Kogi was an immediate hit. Within months they had five trucks and were garnering national attention. People flocked to the truck, and Choi realized he’d found his calling. It wasn’t just about Kogi’s economic success, but the way the food resonated with people who often had never had a real chef cook for them. It represented a full circle in more than one way — his rebelliousness had found a purpose and Kogi found a particularly enthusiastic reception in Redondo Beach and Torrance.

“All of the South Bay is a seminal cornerstone of Kogi,” Choi said. “Anyone will know. Torrance was one of our first neighborhoods. Seeing all the people and their faces and the hunger, their energy and the love — that started to inform me more about what Kogi is doing, and then it became a deeper thing.”

He rebelled from the established structures of a culinary career, and each dish he subsequently created pulled off this same trick: breaking from tradition while uniting disparate elements.

He grapples with structure to this day, even with media appearances. He can’t give TED talks because the module structure is too rigid for him and he recently had trouble meeting the format at a storytelling event for public radio.

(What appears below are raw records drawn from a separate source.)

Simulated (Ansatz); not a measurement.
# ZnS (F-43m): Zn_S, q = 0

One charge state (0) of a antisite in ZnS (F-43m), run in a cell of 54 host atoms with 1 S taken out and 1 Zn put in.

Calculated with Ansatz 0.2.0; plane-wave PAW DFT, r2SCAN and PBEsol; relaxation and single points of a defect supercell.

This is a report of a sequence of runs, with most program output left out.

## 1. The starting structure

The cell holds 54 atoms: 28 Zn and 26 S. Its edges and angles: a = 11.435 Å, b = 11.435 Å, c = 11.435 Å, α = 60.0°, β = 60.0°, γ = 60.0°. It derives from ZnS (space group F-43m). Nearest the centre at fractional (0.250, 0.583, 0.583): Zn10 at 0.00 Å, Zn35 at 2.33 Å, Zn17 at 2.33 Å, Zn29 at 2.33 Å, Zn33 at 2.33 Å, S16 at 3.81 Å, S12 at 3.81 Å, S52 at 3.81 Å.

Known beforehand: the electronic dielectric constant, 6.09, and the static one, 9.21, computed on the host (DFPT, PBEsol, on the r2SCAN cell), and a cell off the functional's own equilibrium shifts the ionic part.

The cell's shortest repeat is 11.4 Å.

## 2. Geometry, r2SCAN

“When someone tries to tell me what to do, I completely go blank and I can no longer retain any of the information,” Choi said. “I become the Incredible Hulk and I can’t breathe anymore. I need to run away from that situation and I will burn down everything around me to get away from it….If i start to read things too long in the way you are supposed to read it, by the fourth or fifth sentence everything becomes blurry and everything becomes code.”

Choi believes he has a learning disorder, but he has turned what is often perceived as a character flaw in society’s terms into one of his biggest strengths.

“My stubbornness and my aggressiveness is what allows me to create things that people don’t believe can exist in many ways,” Choi said. “I still operate that way, like as a kid, where if I see something, I do anything I can to try to bring it to life.”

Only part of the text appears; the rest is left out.